John Heliker

Born in Yonkers, New York in 1909, Heliker studied painting at the Art Students League from 1927-29. He taught at the Colorado Springs Fine Arts Center and was a Professor of Art at Columbia University for twenty-seven years. He has also taught at the Art Students League, the New York Studio School (he was a founding faculty member), and in the MFA Painting Program at Parsons School of Design. His work was exhibited nationally in the major survey exhibitions of the Carnegie Institute, the Brooklyn Museum, the Cleveland Museum, the Corcoran Gallery, the Museum of Modern Art’s ABSTRACT PAINTING IN AMERICA, and many others. The Whitney Museum of American Art honored Jack with a mid-career retrospective in 1968, and he has been included in numerous Whitney Museum annuals and biennials. He was represented at the Bicentennial Exhibition AMERICA: 1976 at the Corcoran Gallery of Art in Washington, DC that traveled through the country, and his work toured Europe through USIA in the 1950’s and was featured at the World’s Fair in Brussels in 1958 and in Osaka in 1969.

Among the artist’s many awards are the Prix de Rome (1968), a Guggenheim Fellowship (1951), three Ford Foundation Purchase awards, and numerous awards from the National Academy of Design including the Benjamin Altman prizes for Landscape, Figure and Still Life.
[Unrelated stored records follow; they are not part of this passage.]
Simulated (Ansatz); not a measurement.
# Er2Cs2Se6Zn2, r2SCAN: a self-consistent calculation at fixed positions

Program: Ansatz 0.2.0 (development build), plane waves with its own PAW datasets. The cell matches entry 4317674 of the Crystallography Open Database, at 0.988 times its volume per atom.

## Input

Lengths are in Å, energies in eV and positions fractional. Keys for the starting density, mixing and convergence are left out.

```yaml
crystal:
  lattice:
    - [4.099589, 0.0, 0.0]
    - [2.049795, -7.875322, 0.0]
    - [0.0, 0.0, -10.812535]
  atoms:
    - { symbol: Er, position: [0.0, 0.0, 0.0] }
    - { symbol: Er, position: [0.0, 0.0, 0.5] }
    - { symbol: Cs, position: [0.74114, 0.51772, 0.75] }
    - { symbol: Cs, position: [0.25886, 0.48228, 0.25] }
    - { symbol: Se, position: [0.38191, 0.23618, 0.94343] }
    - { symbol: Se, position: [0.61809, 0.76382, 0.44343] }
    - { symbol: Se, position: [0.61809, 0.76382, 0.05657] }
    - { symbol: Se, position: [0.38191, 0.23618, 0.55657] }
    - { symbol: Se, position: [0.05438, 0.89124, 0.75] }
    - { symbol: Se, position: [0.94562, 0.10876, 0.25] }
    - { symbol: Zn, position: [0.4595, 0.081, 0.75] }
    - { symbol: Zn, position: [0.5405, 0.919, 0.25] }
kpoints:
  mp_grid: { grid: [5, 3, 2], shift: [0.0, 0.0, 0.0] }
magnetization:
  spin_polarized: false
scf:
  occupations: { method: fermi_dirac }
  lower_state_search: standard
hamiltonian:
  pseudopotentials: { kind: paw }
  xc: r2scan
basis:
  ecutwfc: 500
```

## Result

Heliker was elected a member of the National Institute for Arts and Letters in 1969 and was an Academician of the National Academy of Design. From the American Academy of Arts and Letters he won a Gold Medal for Merit and a Purchase award and grant in 1967. The artist was awarded Honorary Doctorates of Fine Arts from Colby College, Maine and from Bard College, New York. His works are included in numerous public and private collections, including the Metropolitan Museum, the Museum of Modern Art, the Brooklyn Museum, the Walker Art Center, the Philadelphia Museum and the Whitney Museum, among many others. In Maine alone, his works are in The Farnsworth Art Museum, The Portland Museum, The Ogunquit Museum and in the museums at Bowdoin and Colby Colleges.